Rio+20, the United Nations Conference on Sustainable Development held in Rio de Janeiro last week. Source: government.ru
The future we want will not exactly be the future we will have. At least, that is what can be gleaned from the preliminary results of Rio+20, the United Nations Conference on Sustainable Development held in Rio de Janeiro last week.
The summit’s final document, entitled “The Future We Want,” includes 49 pages of good intentions but few concrete actions: it does not specify responsibilities or deadlines or identify sources of financing for initiatives that aim to achieve sustainable development, especially in developing countries.
The disappointment of the non-governmental organizations that took part in the meeting was loud and clear. They complained that the leading countries produced a weak agreement to face the planet’s environmental challenges and used the global financial crisis as an excuse for not approving financing for sustainable development projects.
“It was frustrating,” summed up Brazilian activist Iara Pietricovsky, a representative of the People’s Summit, a civil society group. World leaders, however, had a different perspective and defended the conference as an important step forward for future environmental debate.
Sha Zukang, secretary-general of Rio+20, defended the meeting’s legacy. “In Rio, world leaders drew up a framework for action. We have built a great legacy concerning the future we want.”
Yet Ban Ki-moon, Secretary-General of the United Nations, made conflicting remarks in less than 24 hours. He criticized the document resulting from the efforts (Herculean, incidentally) of Brazilian diplomacy, and defined it as not ambitious enough.
The next day, recalling that he was a diplomatic representative, he accepted the tone set by the Brazilian Ministry of External Relations and brought his view into line with that of Brazilian President Dilma Rousseff.
In an official statement, he assessed Rio+20 as a “solid basis for the promotion of sustainable development.” Misunderstandings aside, the fact is that, 20 years after the first environmental conference (Rio’92), there is a lingering sense that countries still do not understand the urgency of finding alternatives to the current development model.
Uncertain future
As a forum in which multiple viewpoints were expressed, Rio+20 could be considered a success, as the Brazilian authorities insist. Yet, as a means for saving the planet by reviving political commitment to sustainable development, it missed the mark, critics and activists said.

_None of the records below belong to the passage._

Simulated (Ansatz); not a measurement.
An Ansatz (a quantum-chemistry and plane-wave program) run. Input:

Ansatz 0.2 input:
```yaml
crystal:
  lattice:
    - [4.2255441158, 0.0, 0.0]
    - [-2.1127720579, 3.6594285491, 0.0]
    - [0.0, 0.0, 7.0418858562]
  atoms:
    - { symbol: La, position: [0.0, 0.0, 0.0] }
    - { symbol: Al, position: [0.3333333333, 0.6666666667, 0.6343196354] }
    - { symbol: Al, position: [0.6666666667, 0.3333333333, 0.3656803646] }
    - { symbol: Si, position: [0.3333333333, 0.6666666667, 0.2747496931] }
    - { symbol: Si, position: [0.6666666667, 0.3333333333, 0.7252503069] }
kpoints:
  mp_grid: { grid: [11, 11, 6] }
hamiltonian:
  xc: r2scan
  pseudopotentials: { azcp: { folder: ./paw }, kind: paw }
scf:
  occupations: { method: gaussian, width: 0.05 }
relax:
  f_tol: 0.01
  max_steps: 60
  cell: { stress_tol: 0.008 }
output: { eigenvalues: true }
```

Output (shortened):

Countries kept their wallets closed. Now, lacking representatives from heavyweight countries – in terms of both economics and pollution, such as U.S. President Barack Obama and German Chancellor Angela Merkel – penny-pinching became the standard for the conference negotiators as well.
Activists said that even the $20 million announced by U.S. Secretary of State Hillary Clinton for financing clean energy projects in Africa is nowhere near enough.
If the final Rio+20 document “is the product of the collective ambition of the countries that attended this conference,” as President Dilma Rousseff said during the event’s closing session, then the world’s leaders are not very ambitious.
As Russian Prime Minister Dmitry Medvedev also said, “I have no doubt we can all do more." In a statement made on Wednesday, June 21, the Russian Prime Minister affirmed that this was a global agreement, including measures that all countries must implement.
“There is only one simple truth: only together and as a team can we make our world more peaceful, safer and more comfortable for the current and future generations,” Medvedev said.
In a veiled critique of other major powers, Medvedev said that Russia was continuing to uphold its responsibilities, mainly with respect to the Kyoto Protocol.
One of the few concrete results of the conference was the creation of the Rio+ Center (International Center for Sustainable Development). Its objective will be to encourage dialogue, but the date for its establishment at the Federal University of Rio de Janeiro has not yet been set.
There will also be a type of promissory note to be collected in 2013, when the leaders form a working group to present proposals to be implemented after 2015. After that date, the Sustainable Development Goals, building on the Millennium Development Goals, will be introduced.
The hope is that the member states of the United Nations will be able to establish a green economy on a global scale. This is a tremendous challenge, either today or three years from now.
Norma Moura is a journalist and has been assistant editor at the Brasília office of Jornal do Brazil and for the politics section of Correio Braziliense.